Shiv Sena suggests Agro-scientist M.S. Swaminathan for President, If BJP not ready for Bhagwat
New Delhi : Virtually snubbed by the ruling National Democratic Alliance (NDA) over its candidate Rashtriya Swayamsevak Sangh (RSS) chief Mohan Bhagwat for the post of President, the Shiv Sena on Friday threw up the name of agro-scientist M.S. Swaminathan for the top job.
In the same breath, Sena President Uddhav Thackeray also said that if the Bharatiya Janata Party (BJP) President has a good candidate, his party (Sena) would give it a thought.
He expressed the party's desire to have a "consensus candidate", who would be elected without a contest.
"If we want to make India a 'Hindu Rashtra', then Bhagwat is our first choice, first preference. But if anybody has objections to him, then Swaminathan should be made the President," Thackeray told media persons.
However, he added that "we are also known as a 'Krishi pradhan desh' and hence it is appropriate that we have a person like Swaminathan" as President.
Earlier, party MP Sanjay Raut demanded that Swaminathan's name be considered for President if the BJP was not ready for nominating Bhagwat.
The Sena statements came barely 48 hours before a Shah-Thackeray "summit" scheduled for Sunday morning to solicit and secure its support for an NDA candidate for the Rashtrapati Bhavan.
In fact, on at least two previous occasions, the Sena had jolted the NDA by supporting Congress nominees -- former President Pratibha Patil in 2009 and later current President Pranab Mukherjee in 2012.

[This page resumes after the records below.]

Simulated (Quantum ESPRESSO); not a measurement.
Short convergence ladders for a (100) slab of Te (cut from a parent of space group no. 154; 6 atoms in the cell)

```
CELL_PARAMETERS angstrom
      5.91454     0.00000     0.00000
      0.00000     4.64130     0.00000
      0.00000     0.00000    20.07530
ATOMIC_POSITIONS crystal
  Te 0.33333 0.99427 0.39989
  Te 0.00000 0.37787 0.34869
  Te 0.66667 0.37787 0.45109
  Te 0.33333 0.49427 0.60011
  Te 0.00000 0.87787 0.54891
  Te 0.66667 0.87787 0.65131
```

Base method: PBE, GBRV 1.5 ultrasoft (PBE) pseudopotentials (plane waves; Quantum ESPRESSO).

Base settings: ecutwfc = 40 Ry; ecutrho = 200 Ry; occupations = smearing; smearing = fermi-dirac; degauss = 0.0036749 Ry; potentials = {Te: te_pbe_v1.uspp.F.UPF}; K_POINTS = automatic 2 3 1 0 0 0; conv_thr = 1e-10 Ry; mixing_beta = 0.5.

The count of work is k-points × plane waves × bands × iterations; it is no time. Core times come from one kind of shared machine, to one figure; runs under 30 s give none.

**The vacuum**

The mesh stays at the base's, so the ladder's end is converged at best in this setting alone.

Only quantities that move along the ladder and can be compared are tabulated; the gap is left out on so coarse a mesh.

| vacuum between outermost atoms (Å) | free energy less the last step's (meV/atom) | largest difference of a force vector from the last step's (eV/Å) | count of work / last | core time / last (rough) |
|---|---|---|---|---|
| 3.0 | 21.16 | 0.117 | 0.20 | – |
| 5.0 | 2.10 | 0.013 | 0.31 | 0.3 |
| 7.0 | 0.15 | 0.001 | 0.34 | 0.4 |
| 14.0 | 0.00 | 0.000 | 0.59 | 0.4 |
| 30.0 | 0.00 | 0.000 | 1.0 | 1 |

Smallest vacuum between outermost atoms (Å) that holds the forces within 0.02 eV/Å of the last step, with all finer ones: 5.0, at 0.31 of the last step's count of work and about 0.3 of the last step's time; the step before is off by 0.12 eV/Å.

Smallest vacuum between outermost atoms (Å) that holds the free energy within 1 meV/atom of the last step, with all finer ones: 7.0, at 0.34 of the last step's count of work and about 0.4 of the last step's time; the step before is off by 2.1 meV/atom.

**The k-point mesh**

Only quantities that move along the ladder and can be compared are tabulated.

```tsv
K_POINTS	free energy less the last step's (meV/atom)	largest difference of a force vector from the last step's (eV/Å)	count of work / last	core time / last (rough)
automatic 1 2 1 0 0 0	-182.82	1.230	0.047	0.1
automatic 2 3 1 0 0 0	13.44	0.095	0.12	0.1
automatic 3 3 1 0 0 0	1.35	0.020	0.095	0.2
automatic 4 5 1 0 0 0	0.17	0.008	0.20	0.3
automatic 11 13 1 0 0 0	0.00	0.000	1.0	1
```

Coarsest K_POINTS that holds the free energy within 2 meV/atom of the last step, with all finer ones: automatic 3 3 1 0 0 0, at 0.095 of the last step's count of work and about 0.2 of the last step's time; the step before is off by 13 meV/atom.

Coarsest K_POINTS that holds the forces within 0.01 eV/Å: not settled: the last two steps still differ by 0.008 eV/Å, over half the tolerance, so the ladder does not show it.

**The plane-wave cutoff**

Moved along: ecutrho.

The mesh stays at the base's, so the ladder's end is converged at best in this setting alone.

Swaminathan, 91, decorated with Padma Shree (1967), Padma Bhushan (1972) and Padma Vibhushan (1989), is acknowledged globally as "The Father of Green Revolution" of the 1960s, which catapulted the world's second-most populated country to self-sufficiency in food.
Currently, he is Emeritus Chairman of the M.S. Swaminathan Research Foundation, based in Chennai, which he founded in 1987.
Swaminathan was ranked by Time magazine among 20 Most Influential Asians of the 20th century, along with Mahatma Gandhi and Nobel laureate Rabindranath Tagore.
In 2014, he was made Chairman of the National Commission on Farmers, which submitted its report with recommendations on the agrarian crises in the farmlands across the country.